In the beginning pages of Exodus, we note that the initial group of 70 people who fled the famine in Canaan when Joseph held a high position at the side of the Egyptian Pharaoh has greatly multiplied. Four hundred years later, the current Pharaoh has no memory of Joseph, and the phenomenal growth of the Hebrews is politically worrisome to the Egyptians.. What if these Hebrews, who breed in such numerous swarms despite enslavement and continual hard labor, should side with Egypt’s enemies? So the Pharaoh issues a decree to the mid-wives, personified in the Torah as Shiphrah and Puah: “When you deliver the Hebrew women, look at the birthstool: If it is a boy, kill him; if it is a girl let her live” (Exodus 1:16).

The courageous midwives, risking their own lives, were not about to commit infanticide, however. They feared God more than the Pharaoh. “The midwives, fearing God, did not do as the king of Egypt had told them; they let the boys live.” In what is likely the first recorded case of civil disobedience, the mid-wives did not obey immoral orders. The Torah is teaching us that we can disobey laws that are crimes against humanity. In other words, moral right supersedes sovereign might. In fact, there is a moral imperative to disobey laws that are crimes against humanity.  Perhaps they would not have been able to put it into words, but Shiphrah and Puah, understood that it was their role, even as humble midwives, to be God’s partners in upholding a just and compassionate world. That is the message of the Bible in the first pages of Exodus.

It is a lesson that has not been fully understood even in the 21st century. In our time, the power of high office or money or both all too often still supersede moral right.

Even though the Pharaoh summoned them to account for their actions, the midwives placated him:

“The king of Egypt summoned the midwives and said to them, ‘Why have you done this thing, letting the boys live?’ The midwives said to Pharaoh, ‘Because the Hebrew women are not like the Egyptian women: they are vigorous. Before the midwife can come to them, they have given birth’ ” (Exodus 1: 18-19).

But when the Hebrew women continued to “multiply” by giving birth, the Pharaoh was enraged and ordered his people: “Every boy that is born you shall throw into the Nile, but let every girl live.”

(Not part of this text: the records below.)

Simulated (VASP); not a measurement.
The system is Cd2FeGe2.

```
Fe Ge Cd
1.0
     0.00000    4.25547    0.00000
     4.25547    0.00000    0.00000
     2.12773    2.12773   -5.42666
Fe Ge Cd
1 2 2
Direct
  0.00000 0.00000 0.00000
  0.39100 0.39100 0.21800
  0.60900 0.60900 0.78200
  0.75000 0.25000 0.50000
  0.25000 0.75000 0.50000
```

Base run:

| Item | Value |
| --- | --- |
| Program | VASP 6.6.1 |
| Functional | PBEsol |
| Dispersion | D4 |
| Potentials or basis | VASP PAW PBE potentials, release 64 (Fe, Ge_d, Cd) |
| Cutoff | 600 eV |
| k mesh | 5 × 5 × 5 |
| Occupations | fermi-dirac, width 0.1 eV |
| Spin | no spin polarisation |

That’s how it happened, the Torah portrays, that when Moses was born, his mother hid him in a basket in the reeds of the Nile while his sister, Miriam watched him from a distance until the Pharaoh’s own daughter, sympathetic to the plight of a child, rescued him. The Egyptian princess brought him up as her own son, as an Egyptian prince. This was the Moses who, as a grown man, was to discover the moral responsibility of his own heritage. He would free the enslaved Hebrews by leading them through the desert for 40 years to the shores of the Promised Land. This parasha and the chapters to follow are the very foundation of the Liberation Theology inherent in Judaism.